|Mario Draghi, the ECB president, has taken new measures to slow down the risks to the eurozone economy [Reuters]
The European Central Bank (ECB) has offered a massive cash injection by offering three year loans to banks in an attempt to inject investor confidence in the eurozone.
European banks have the first of two opportunities to get the three-year money on Wednesday, as the ECB hopes to sell up to $590bn worth of loans.
"If the banks form a kind of cartel and extend that help to the governments, the ECB might be helping sovereigns indirectly"
- Christian Schulz,
Berenberg Bank's senior economist
It is the ECB's latest and most dramatic attempt so far to help banks bolster their finances.
The move is intended to minimise the chances of banks responding to the current eurozone turmoil by slamming the brakes on lending.
As announced by ECB chief Mario Draghi last week, the central bank is launching its first-ever 36-month refinancing operation, which will effectively take as much funds as banks want available at just 1.0 per cent for a three-year period.
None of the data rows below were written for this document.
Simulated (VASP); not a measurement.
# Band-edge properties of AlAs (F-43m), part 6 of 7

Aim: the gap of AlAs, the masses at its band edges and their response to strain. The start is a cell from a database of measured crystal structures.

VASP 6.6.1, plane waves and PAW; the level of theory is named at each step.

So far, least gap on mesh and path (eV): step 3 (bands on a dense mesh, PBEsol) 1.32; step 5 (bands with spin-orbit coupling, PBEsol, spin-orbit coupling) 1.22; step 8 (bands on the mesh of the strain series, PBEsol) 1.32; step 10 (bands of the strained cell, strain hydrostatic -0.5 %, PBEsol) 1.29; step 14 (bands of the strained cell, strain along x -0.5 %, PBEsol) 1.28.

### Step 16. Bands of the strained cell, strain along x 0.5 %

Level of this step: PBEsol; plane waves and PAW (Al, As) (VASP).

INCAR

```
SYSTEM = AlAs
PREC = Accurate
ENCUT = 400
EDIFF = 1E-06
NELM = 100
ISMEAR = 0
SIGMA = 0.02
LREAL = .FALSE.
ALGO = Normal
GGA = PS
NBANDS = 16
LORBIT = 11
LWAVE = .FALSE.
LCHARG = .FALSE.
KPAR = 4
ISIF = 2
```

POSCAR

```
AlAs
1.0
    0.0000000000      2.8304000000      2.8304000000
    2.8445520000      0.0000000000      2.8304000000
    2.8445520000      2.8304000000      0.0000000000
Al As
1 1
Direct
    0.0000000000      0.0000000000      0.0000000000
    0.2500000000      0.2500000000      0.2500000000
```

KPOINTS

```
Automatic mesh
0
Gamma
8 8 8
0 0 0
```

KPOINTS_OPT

Already 14 Italian banks, including top lenders UniCredit and Intesa Sanpaolo, have listed a total of $50.2bn of state-backed bonds to be used as collateral for the ECB new funds.
Most market analysts welcome the decision, Christian Schulz, Berenberg Bank's senior economist, says, "In contrast to previous long-term financing operations which have seen only modest demand, recently, the brand-new three-year operation was different because it would introduce longer-term funding certainty".
"But it does take this role very seriously for the banks. If the banks form a kind of cartel and extend that help to the governments, the ECB might be helping sovereigns indirectly," Schulz said.
Mountains of debt
However, analysts are not sure if banks will go on to use the money in this way.
|There are yet no signs that the eurozone is finding its way out of the debt crisis [Al Jazeera]
Some suggest the money will be used to boost bank balance sheets, especially since the ECB lowered its collateral requirements when it announced the loans, enabling weaker banks to apply for the funds.
The recent intensification of the eurozone debt crisis has left a growing range of banks virtually locked out of open funding markets and reliant on the ECB.
The ECB said on Monday risks to financial stability in the eurozone increased considerably in the second half of this year, largely due to the effects of contagion from the debt crisis and bank funding strains.
Especially as many eurozone governments are having great difficulty in borrowing money on the bond market, and next year eurozone governments must sell huge amounts of bonds to finance their mountains of debt.
The ECB has consistently refused to act as the lender of last resort to the governments, insisting it was up to countries to get their finances in order.
With the measures introduced, banks taking the loans from the ECB at low interest rates will now be able to buy sovereign bonds from countries such as Italy and Spain which offer a much higher yield.